|Publication number||US6645429 B1|
|Application number||US 09/481,106|
|Publication date||Nov 11, 2003|
|Filing date||Jan 11, 2000|
|Priority date||Jan 11, 2000|
|Also published as||EP1116664A1|
|Publication number||09481106, 481106, US 6645429 B1, US 6645429B1, US-B1-6645429, US6645429 B1, US6645429B1|
|Original Assignee||The Quaker Oats Company|
|Export Citation||BiBTeX, EndNote, RefMan|
|Patent Citations (4), Referenced by (14), Classifications (14), Legal Events (4)|
|External Links: USPTO, USPTO Assignment, Espacenet|
The present invention relates to a system and method for sterilizing a food packaging area, such as a food packaging clean room, by introducing a sterilizing agent into the atmosphere and contacting surfaces in the area with the sterilizing agent.
Typically, food and beverage products are packaged by high-speed automated filling and packaging machines in a variety of different containers, such as bottles, cartons, boxes, cans, etc. It is advantageous and necessary in some cases, depending upon various factors, including for example, the type of food being packaged and the type of package, for the atmosphere surrounding the food packaging machines as well as various surfaces in the area to be sterilized prior to processing the food or beverage. For example, in processes for manufacturing ultimately shelf-stable products not subjected to undue heat, cold fill processes may require certain sterility.

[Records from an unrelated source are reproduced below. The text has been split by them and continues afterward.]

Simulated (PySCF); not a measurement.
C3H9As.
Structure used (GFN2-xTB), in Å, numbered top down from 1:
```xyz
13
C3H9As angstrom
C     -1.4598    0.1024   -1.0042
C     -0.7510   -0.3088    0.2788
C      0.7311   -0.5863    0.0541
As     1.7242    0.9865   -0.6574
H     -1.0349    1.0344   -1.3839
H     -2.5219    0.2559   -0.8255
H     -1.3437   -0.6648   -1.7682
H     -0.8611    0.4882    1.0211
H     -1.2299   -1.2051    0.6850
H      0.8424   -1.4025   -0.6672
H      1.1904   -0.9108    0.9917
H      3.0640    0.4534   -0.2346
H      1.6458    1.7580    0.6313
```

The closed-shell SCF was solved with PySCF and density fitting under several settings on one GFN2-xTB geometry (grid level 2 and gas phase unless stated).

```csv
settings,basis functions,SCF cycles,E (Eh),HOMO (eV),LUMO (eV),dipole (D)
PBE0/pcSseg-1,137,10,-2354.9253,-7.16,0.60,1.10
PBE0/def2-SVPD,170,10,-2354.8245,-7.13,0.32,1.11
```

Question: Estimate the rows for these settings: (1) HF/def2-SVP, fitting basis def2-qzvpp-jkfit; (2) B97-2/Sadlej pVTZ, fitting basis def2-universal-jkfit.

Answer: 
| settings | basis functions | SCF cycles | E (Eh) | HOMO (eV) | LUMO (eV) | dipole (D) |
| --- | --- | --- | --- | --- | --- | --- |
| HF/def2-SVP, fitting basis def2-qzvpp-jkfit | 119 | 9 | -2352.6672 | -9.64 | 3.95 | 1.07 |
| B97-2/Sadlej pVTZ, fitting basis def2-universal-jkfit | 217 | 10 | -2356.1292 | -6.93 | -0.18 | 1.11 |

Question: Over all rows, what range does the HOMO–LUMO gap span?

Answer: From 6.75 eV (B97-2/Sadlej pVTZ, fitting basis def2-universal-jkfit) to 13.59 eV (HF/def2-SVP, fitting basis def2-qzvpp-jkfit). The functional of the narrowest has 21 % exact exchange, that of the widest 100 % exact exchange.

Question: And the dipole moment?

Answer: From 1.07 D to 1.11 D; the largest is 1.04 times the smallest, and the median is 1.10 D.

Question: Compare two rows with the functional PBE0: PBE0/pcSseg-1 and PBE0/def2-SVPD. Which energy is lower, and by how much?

The level of sterility can be measured in terms of classes which represent the number of particles per cubic meter. For example, cold filling certain preservative-free non-carbonated liquid beverages at temperatures of 120° F. or less into a bottle or other container may require such processing to occur in an area of Class 100 which signifies a maximum of 100 particles greater than 0.5 microns in size per cubic foot of air. Without such sterility, the end product may have a shorter shelf life or fail to meet certain Food and Drug Administration requirements. Additionally, sterilization of the atmosphere and surfaces in the area prior to the processing and packaging of foods and beverages, typically along with certain manufacturing practices, may eliminate the need to sterilize such foods and beverages post packaging. A closed environment, such as a clean room, is often used to minimize potential contamination and to substantially maintain a desired sterile environment level once it has been obtained.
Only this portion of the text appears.